The Stonehage Fleming family office advises over $150bn (£118.1bn) for a number of the world’s wealthiest families. This includes the Fleming family, descendants of Robert Fleming, founder of merchant bank Robert Fleming & Co. Its activities are mainly those associated with private clients and bespoke investment management, but it also owns a standalone investment management business, Stonehage Fleming Investment Management (SFIM), which offers a small range of actively managed portfolios, including the Best Ideas Equity fund, which holds around £1.8bn of the £16.8bn in SFIM’s range.

The other funds in the range include a series of multi-asset portfolios, a responsible investment fund, an AIM fund and a UK smaller companies offering, many of which came with the group’s acquisition of Cavendish Asset Management for around £1bn in 2020.

Best Ideas has been running since 2013. In common with other best ideas funds, it is concentrated – just 29 stocks – and long-term – over a quarter of the companies in the portfolio have been held since inception. The focus is on quality companies with a strategic competitive edge that allows them to compound their growth over many years.

In defining ‘quality’, Smit initially screens on 15 quality tests. From there, he examines companies through the prism of four quality pillars: they need sustainable organic growth; high-quality management and business culture; strong and sustainable margins; and return on invested capital, plus high and resilient cashflow.

He says: “These four pillars mean we end up with high organic growth businesses. We’re in the quality growth camp. Although our sector positioning comes from the bottom up, over the 10 years, we’ve moved from being quite staples-driven, to very technology and digital-driven. Technology and healthcare are the main sectors now, though it is still well-diversified.”
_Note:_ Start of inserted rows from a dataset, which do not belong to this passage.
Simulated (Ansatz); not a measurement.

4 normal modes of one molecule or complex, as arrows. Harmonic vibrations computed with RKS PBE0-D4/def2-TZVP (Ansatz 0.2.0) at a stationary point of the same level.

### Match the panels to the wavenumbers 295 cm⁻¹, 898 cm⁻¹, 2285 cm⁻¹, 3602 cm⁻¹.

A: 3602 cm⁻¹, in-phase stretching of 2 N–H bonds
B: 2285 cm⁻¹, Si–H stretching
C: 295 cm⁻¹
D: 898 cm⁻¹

More than three-quarters of the fund is in US-listed companies, although the US accounts for only around half of the underlying revenues from companies in the fund. Its second-largest revenue exposure is in emerging markets, at around one-quarter, and then continental European markets.

Smit says: “It has always been that way. We look for proper governance and entrepreneurship. It’s not surprising we end up with American companies as a result.”

He wants to access the growth of emerging markets, but without the volatility of emerging capital markets, and with good management and governance. He says: “We’re trying to capture the emerging market consumer, that’s where the future growth lies in many different products. In many of those countries you find a large middle-income bracket.”

This is the driving force behind his weighting in a number of luxury goods companies, including EssilorLuxottica.